Then, as
now, there was a multi-candidate race among Republicans in the New
Hampshire primary. Then, as now, two of them appeared to be in a
tight race for the top spot, with the rest of the pack far behind
in the polls. A few days before the primary, Reagan, the hero of
the party's conservative ranks, and George Bush, winner of the Iowa
caucus, were scheduled to meet in a one-on-one debate sponsored
by the Nashua Telegraph. When the Federal Elections Commission ruled
the newspaper couldn't sponsor the debate without including the
other candidates, the Reagan campaign offered to pay for the event.
John Connolly
was campaigning in South Carolina, but candidates Bob Dole, Phil
Crane, Howard Baker and John Anderson showed up on stage at Nashua
High School, claiming the right to participate in the event. Reagan
went to the mike and began to argue for their inclusion when the
moderator ruled him out of order. When Reagan continued speaking,
Breen instructed Molloy to turn off the microphone.
"It was
total chaos," said Molloy, with Reagan continuing to talk
and people in the audience shouting their opinions of Breen's effort
to silence the former California governor. Eventually, order was
restored, the other candidates left, and the two-way debate took
place. But the confrontation over the microphone became the big
news story.
"Nobody
remembered anything that was said in the debate," said
Molloy, himself included.
With the possible
exception of reporters covering the campaigns on a daily basis,
Molloy sees and hears more candidates more often than anyone. But
he is busy tending to the sound, lighting and visual effects - not
the content of the speeches or the debating points.
"When
they get up to the microphone to speak, my job is to make sure something
comes out," he said. "After that, they're on their
own."
The lasting image
of Reagan reminding the moderator who was paying for the microphone
helped reinforce the candidate's reputation for toughness and a
willingness to take a stand. "It showed he had some moxie,
and I think people liked that," said Molloy. Reagan won
the primary in a landslide a few days later and the rest, including
Molloy's microphone, is history.
"After
Bill Clinton became president, Mrs. Reagan announced she wanted
to have an exhibit called 'Our 42 Presidents," or something
like that. She was looking for artifacts of each of the presidents."

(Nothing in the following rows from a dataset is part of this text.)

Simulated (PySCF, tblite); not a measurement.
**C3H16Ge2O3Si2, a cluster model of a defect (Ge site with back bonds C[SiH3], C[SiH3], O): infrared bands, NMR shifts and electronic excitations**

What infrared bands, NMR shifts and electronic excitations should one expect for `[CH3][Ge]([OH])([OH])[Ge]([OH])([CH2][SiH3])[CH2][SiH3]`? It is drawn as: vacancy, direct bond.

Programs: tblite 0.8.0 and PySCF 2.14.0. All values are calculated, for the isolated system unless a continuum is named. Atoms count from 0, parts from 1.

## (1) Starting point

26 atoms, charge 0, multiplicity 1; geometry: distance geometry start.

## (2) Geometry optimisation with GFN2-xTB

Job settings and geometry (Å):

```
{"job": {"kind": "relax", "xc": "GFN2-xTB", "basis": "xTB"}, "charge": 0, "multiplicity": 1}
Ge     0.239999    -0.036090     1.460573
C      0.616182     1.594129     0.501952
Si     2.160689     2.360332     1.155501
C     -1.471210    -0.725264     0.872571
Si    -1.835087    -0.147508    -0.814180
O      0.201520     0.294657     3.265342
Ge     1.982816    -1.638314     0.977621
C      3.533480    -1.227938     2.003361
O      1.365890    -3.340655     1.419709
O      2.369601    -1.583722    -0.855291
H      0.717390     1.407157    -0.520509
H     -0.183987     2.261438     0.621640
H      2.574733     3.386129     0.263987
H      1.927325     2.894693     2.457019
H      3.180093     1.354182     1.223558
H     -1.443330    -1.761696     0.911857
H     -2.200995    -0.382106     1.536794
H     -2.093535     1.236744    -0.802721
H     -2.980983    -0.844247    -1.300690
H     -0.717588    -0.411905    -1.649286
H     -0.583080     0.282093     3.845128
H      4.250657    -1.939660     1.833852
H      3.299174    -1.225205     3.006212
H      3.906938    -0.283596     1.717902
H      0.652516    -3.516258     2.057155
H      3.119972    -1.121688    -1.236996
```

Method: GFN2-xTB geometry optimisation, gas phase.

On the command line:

So the microphone, on loan from Molloy, is on display at the Reagan
Library in California, in a section on the New Hampshire Primary.
He will not tell
who he favors in the current primary. "Whichever one spends
the most money with me," he laughed.
He has worked
for presidential hopefuls of both major parties over the last seven
New Hampshire primary campaigns, but he remembers them more for
their personality traits than their political platforms.
"Bob Dole
was a very funny guy," he said, recalling witticisms he
would hear from the former Sentate majority leader and 1996 Republican
nominee. "I think if (his advisers) let him be himself instead
of handling him, he would have been better off." Michael
Dukakis, the Democratic nominee in 1998, was often concerned about
the height of the lectern. About an hour before a speaking engagement
at the Sheraton in Bedford, Molloy recalled, the height-challenged
Massachusetts governor arrived to check out the platform.
"Get me
up or get it (the lectern) out!" he demanded. The problem
was solved by placing a glass rack behind the lectern for Dukakis
to stand on.
During this primary
season, Molloy has done more work for the Bush campaign than any
other. "I've never seen anything like the crowds he gets,"
said Molloy. "It's like they've come out to see a movie
star." He also says Bush's advance team is the best he's
seen in his 24 years of work with political campaigns.
"Here,"
he said, holding up several pages of a fax from the Bush campaign.
"They tell you exactly where they're going to be and what
their needs are." The Gore campaign, on the other hand,
"is apt to waste a lot of your time over two or three days
looking at different sites. Then they'll call the next day and say
they've changed their mind."
As busy as he
is in the primary season, Molloy can afford to be selective about
what jobs he'll take, particularly at the last minute.
While Molloy spends
most of his time at the job sites, his wife, Lorene, runs the office.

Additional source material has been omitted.